Indian microfinance warns of crisis after suicides

Author: 
ERIKA KINETZ | AP
Publication Date: 
Fri, 2010-10-29 01:36

Microfinance — initially designed to free the poor from usurious rates charged by moneylenders by giving them small, affordable loans — has come in for increasing scrutiny as booming growth and profitability have complicated its founding ideals.
The government of Andhra Pradesh state — which accounts for about a third of microlending in India — is investigating 56 suicides that occurred over the past 60 days that were allegedly linked to high interest rates and aggressive loan collection tactics by microfinance institutions, principal secretary for rural development R. Subrahmanyan said Thursday.
The investigation should be completed next week, he said.
Those suicides prompted the state to issue an emergency ordinance two weeks ago that requires microfinance institutions to register with the state by Friday and bans loan collectors from visiting people’s homes.
Andhra Pradesh’s crackdown is rooted in the belief that poor borrowers should not pay a profit-making intermediary — i.e. a microfinance company — for access to credit, when the state already has 1 million self-help groups that bring funds directly from banks to borrowers.
That network last year brought 64.0 billion rupees ($1.4 billion) from banks directly to 10 million households, without relying on any profit-taking intermediaries, Subrahmanyan said.
“What microfinance institutions say is what banks are giving to self-help groups is not meeting requirements,” Subrahmanyan said. “That may be so, but the solution does not lie in introducing another agent.” Andhra Pradesh is urging banks to provide more credit to self-help groups, he said, even as banks cut off credit to microfinance institutions.
Since the state’s emergency ordinance, commercial banks — which provide 80 to 85 percent of capital at most microfinance companies — have stopped approving new loans nationwide, said Alok Prasad, chief executive of the Microfinance Institutions Network, a group of 44 of India’s largest microfinance companies.

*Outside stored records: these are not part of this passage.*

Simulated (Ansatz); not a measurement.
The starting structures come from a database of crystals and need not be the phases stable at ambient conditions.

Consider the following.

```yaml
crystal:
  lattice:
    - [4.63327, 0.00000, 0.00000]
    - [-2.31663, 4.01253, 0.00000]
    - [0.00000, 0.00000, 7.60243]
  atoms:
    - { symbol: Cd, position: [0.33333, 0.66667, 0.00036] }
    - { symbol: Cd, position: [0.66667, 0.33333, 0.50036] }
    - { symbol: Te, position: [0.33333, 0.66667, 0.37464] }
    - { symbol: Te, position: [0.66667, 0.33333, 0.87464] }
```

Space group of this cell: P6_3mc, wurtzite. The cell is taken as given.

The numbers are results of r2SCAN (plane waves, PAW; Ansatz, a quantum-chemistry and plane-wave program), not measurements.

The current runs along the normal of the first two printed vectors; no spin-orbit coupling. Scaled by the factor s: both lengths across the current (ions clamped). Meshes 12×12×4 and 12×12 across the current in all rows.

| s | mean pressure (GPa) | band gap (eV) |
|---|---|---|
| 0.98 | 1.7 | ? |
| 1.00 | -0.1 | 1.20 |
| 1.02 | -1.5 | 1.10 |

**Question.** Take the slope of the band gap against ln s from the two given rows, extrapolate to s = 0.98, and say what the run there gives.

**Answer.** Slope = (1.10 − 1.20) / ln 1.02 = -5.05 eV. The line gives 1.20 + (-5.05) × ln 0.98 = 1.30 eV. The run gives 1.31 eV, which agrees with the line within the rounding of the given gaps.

“For the industry, raw material is money. If my raw material suddenly stops, how do I stay in business?” Prasad said. “I’m not saying it’s hitting anyone hard today, but it will.” At least one bank based in Hyderabad has asked the microfinance companies it lends to account for client suicides, loan collection tactics and the use of middlemen, as well as to declare that their interest rates are reasonable.
Prasad said the 70 to 75 registered microfinance companies, many of whom he represents, are not the problem.
He points the finger at the 500 to 800 unregulated companies, which he says are little better than loan sharks trying to dress themselves up as proper microfinance groups.
Prasad met with Reserve Bank of India officials on Thursday to urge them to assert themselves as the sole regulator of the industry.
“The central bank understands what we are doing, but the Andhra Pradesh state government doesn’t,” he said.
The central bank oversees only those companies, generally the largest, which are registered non-banking finance companies. They cover 80 percent of the business by loan volume, but constitute a small percentage of the total number of India’s lenders, the Reserve Bank of India says.
The central bank encourages banks to lend to microfinance companies by classifying them as a “priority sector.” All commercial banks in India, including foreign ones, must lend about a third of their book to priority sector enterprises.
However, the Reserve Bank seems uncomfortable with the profits reaped by microfinance companies, ordering a panel earlier this year to examine whether the “priority sector” designation should be revoked. That question is likely to be taken up by a committee formed last week to broadly examine microfinance oversight.
Prasad said his 44 member companies have pledged to bring down interest rates, with 70 percent reducing rates by 1 to 3 percentage points over the last 12 months.
On Wednesday, SKS Microfinance said it was cutting its annualized borrowing rate in Andhra Pradesh from 26.69 percent to 24.55 percent.
The company, India’s largest microfinance lender, was the first to go public here. Its stock closed at 1,003.5 rupees a share Thursday, down 26.5 percent from its first day of trading.
An Andhra Pradesh police official declined to answer questions by phone.